Could I turn it into a function and then loop it? Can I get any guidance on that? Thank you very much

Suggestion: change `picOne` `picTwo` .... to `pic1` `pic2` .... so you can use a variable `$('#pic'+i)` — David Starkey, Jun 17 '13 at 14:36
Also, for your img styles, consider making a `class='pic'` rather then call all of them by ID. `#picOne, #picTwo,` ... becomes `.pic{` — David Starkey, Jun 17 '13 at 14:37

Scott Mermelstein · Accepted Answer · 2013-06-17T16:55:21.570

Everyone's answering the question, but not solving the problem.

Sure, you can just put a loop wrapper around it (preferably one that doesn't terminate), but why not just program it right? Why have all the hardcoded times, and why not make it more robust?
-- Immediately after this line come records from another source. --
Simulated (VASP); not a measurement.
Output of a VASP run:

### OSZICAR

Try rewriting your code like this. It makes it much easier to modify the pictures you loop through:

var pictures = ["picOne", "picTwo", "picThree", "picFour", "picFive"];
var index = 0;

var displayImage = function() {
    if (index == pictures.length) { return; }

    $("#" + pictures[index++]).fadeIn(1500).delay(3500).fadeOut(1500, displayImage);
};

displayImage();

Then, if you want to loop back, you simply tweak the displayImage function:

var displayImage = function() {
    if (index == pictures.length) { index = 0; }
    $("#" + pictures[index++]).fadeIn(1500).delay(3500).fadeOut(1500, displayImage);
};

TRY IT at jsfiddle

EDIT

On more careful reading of your question, I see that my original answer didn't do exactly what you needed. You have it set so that every five seconds, one will have faded out and the other one will have faded in. Currently, mine takes 6.5 seconds, since mine is all operating sequentially instead of concurrently. To make it come close to matching yours, just change the 1500s to 750s:

    $("#" + pictures[index++]).fadeIn(750).delay(3500).fadeOut(750, displayImage);

This will take the right amount of time. It's slightly different from yours, in that one fades out all the way before the other fades in. The alternative is to actually skip the fadeIn and keep the fadeout. This is a lot closer to the way yours looks.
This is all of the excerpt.